Hpl2:Tutorials:level editor:tutorial 5
- 1 Level Editor - Props
- 2 Prop Dimensions(height, width, positions)
- 3 What are dimensions?
- 4 Dimensions with Scale and Placement - The most important part of this guide.
- 5 Props sets and bases. THIS IS A WORK IN PROGRESS BY REL BELOW THIS LINE.
Level Editor - Props
Static Objects and Entities.
The HPL2 Level Editor is a prop heavy level designer. About 90% of your map will consist of prop Walls, Ceilings, and Doorways. Props also make up details such as windows, furniture, debris, etc… I will talk about that later on.
Props are created by selecting the Static Objects tool(6) and some with the Entity Tool (7). Both tools do not use the same props, Static Objects is used for props that are used to create the map, such as Walls, Ceilings, Doorways(not doors), Debris with physics(Rocks, Carpets).
The Entity Tool is used for props you can interact and Script with. Props such as Doors, Closets and chests that open, tinderboxes/oil, NPC, interactive items, notes and diary entries. Think dynamic with entities, they are the props that are used in scripting and events. Entities would be something like a key that opens a door, or a door that loads a new map. Entities are Props that can or do serve a purpose, think physics, furniture, inventory items, quest items, levers, doors, torches, etc…
Prop Dimensions(height, width, positions)
Dimensions for props are incredibly important because knowing them makes mapping incredibly faster, more enjoyable, and less tedious.
Now this guide will be focused mainly on Static Objects because they need the correct sizes to look and fit right. They are like legos, all have set sizes to work with one another.

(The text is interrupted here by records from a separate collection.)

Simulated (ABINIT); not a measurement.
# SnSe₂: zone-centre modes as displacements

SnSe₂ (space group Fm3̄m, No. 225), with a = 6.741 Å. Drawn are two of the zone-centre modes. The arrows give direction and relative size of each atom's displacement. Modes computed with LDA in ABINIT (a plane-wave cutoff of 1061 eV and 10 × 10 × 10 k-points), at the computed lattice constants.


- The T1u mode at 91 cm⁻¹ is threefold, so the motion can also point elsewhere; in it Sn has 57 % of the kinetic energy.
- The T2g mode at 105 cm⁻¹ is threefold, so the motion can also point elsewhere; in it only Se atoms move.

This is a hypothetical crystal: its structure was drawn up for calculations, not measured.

You might be asking “Why not entities?” the reason being for not going over entities is because they dont make up the surroundings of a level, such as walls, they are interactive or have scripting tied into them, you place them where you want and are mainly used for detail so correct placement doesnt fall under entities nearly as much as static objects.
Now Knowing the correct sizes and sizes that work all around well together with props will allow you to quickly map an area without trying to get size right or messing around with sizes to get things to fit right.
For Example, notice how this doesnt fit right.(Left) And how it does fit(Right) CLICK TO ENLARGE!!!!
What are dimensions?
IMPORTANT: 99% OF WHAT THIS GOES OVER IS SIZE AND PLACEMENT, BOTH ARE IMPORTANT BUT CAN BE CONFUSING SO ANYTIME I TALK ABOUT SIZE OR PLACEMENT I WILL SAY SO BECAUSE THEY ARE VERY DIFFERENT. ROTATION WILL BE EXPLAINED BRIEFLY.
Dimensions fall under x/y/z and make up the placement, rotation, and size for any primitive, prop, and entity. They are what you base the Scale, depth(depth is not used in the editor), area, rotation, and position when using something as a 3D level editor using a grid axis(X/Y/Z are the axis)
Now dimensions can be confusing in level editors because they change what they do whenever the rotation is changed, im not gonna bullshit anyone here, i dont know why that happens, im guessing, that when you rotate a flat plane to a curve instead of being perfectly straight wall or floor, is that then it starts using all 3 axis(X/Y/Z) instead of 2. I will NOT BE GOING OVER THIS
Regardless, understanding the x/y/z when it comes to prop placement will make your mapping experience a WHOLE lot better.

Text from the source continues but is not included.